An elderly stock taker visited once a month to weigh the surviving fish and count the unopened bottles, but his reports were irreconcilable with Miss Murphy’s ledgers. With the bank balance heading south, Miss Murphy took to the hills. Yet ‘by trial and error, hook and crook, we got it right to see the blue skies of success’, he said.

O’Neill was a jovial, sometimes libidinous figure, helping to create the convivial atmosphere enjoyed by a glittering array of diners. Each morning, he stuck a finger into the table flowers to ensure they had sufficient water. He once threw David Bailey out, claiming that the photographer ‘looks like a tramp’. En route to Northern Ireland he dropped in for a vodka and orange, plus another to drink while driving to the airport.

He recalled how Princess Margaret once dined at the brasserie and asked to see the kitchen. ‘Our great maître chef, Charles Plumex, well over 7ft in his toque and twice the height of HRH, called his brigade to attention like a drill sergeant in the Irish Guards’, he said. ‘His chefs froze with wooden spoons and whisks in the ‘present arms’ position … It was a moment to savour’.

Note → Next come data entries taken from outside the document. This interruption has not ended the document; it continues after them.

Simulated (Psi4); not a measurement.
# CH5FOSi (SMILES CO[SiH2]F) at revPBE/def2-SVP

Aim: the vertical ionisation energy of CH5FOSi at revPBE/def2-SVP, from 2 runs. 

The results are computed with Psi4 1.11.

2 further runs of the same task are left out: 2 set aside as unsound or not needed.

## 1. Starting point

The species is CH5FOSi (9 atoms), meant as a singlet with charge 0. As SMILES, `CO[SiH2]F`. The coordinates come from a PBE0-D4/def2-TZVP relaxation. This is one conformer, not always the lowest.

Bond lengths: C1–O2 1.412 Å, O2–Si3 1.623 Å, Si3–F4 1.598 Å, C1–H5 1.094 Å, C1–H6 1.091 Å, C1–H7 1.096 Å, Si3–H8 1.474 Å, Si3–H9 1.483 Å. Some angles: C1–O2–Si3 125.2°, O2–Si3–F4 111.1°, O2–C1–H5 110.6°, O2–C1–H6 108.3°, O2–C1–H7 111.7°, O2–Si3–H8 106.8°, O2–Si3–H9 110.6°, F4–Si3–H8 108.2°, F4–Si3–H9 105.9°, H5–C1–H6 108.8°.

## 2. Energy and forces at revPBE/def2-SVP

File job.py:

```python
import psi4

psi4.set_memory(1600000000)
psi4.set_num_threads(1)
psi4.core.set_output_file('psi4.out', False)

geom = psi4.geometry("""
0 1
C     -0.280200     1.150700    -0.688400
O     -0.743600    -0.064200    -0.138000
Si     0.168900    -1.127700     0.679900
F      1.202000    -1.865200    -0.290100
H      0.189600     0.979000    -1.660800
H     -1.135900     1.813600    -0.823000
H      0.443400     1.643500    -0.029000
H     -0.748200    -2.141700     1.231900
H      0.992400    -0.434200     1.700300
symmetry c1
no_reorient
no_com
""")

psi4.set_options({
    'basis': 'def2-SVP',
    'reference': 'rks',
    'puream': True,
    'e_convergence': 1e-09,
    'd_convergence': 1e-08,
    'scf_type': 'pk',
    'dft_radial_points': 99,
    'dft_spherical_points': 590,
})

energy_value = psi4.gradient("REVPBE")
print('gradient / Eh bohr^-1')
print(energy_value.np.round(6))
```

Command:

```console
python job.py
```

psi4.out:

After ten years O’Neill and his colleagues sold the business to the Savoy Group, a move he soon regretted. In 2002, having succeeded as the 3rd Baron Rathcavan and by then pursuing a career promoting tourism in Northern Ireland, he bought it back, ‘supported by a few fellow peers, a clever gourmet investment banker and a colossus chef friend’.

In 1980 his biggest challenge had been ‘dodging Frisbee plates, thrown by disgruntled Greek waiters’; now he had to deal with ‘the nightmare of IT, BT, Epos or anything to do with modern technology’. Meanwhile, English-speaking waiters with valid national insurance numbers proved hard to find. ‘Our first customer asked for a Virgin Mary’, he said. ‘Our beautiful statuesque lady on the temporary cash desk wrote down One Virgin Harry’.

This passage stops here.